Meanwhile, Galicia remained on the volatile fault line between Catholicism and Orthodoxy, and the Catholic Austrians gave no small trouble to the Orthodox Rusyns, as the Trans-Carpathian people were called.41 While the Poles always maintained a dialogue—albeit an uneven one—with the Russians, the Austrians viewed the Russian element with a cooler malice. The Russian Empire was gaining might, and the pull of a strong, Orthodox monarchy was growing among the Rusyns. Galicia contained a large population of non-Polish people who became polarized between those who considered themselves part of the Russian people—the Orthodox—and those who considered themselves Ukrainians, having a separate identity from Russia—mostly consisting of Uniates. Fearing a separatist uprising, Vienna began to systematically exploit this division, supporting the Ukrainophiles in every way. Thus, efforts were increased to drive the psychological wedge between Russians and Ukrainians even deeper, and Galicia became a stronghold of Ukrainian nationalism, as it is even today.
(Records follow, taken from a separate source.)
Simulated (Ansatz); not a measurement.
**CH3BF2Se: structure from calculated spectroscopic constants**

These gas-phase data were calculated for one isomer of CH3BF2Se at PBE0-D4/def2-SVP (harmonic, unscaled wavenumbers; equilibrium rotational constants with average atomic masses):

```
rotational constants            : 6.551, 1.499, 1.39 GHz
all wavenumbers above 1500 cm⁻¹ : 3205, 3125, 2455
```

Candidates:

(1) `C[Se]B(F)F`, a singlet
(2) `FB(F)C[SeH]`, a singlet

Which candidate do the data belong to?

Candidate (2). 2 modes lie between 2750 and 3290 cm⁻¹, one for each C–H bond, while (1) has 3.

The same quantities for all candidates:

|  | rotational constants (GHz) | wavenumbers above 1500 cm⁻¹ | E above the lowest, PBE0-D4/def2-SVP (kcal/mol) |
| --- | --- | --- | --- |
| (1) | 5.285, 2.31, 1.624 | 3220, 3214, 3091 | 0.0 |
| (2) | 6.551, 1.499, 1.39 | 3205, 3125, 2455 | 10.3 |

Once an instrument of Polish domination, the Greek (ByzantineRite) Catholic Church now became an instrument of this rising Ukrainian nationalism. Austria also financed the publication of literature in the language used by Rusyns and Galicians, in order to cultivate a greater linguistic difference between Russian and Ukrainian. Rusyns were more and more called a special nation with their own unique history, and Russia was framed as an enslaver and occupier. These methods of social engineering continued up to the fall of the Austro-Hungarian Empire, but they have had a lasting effect on Galicia.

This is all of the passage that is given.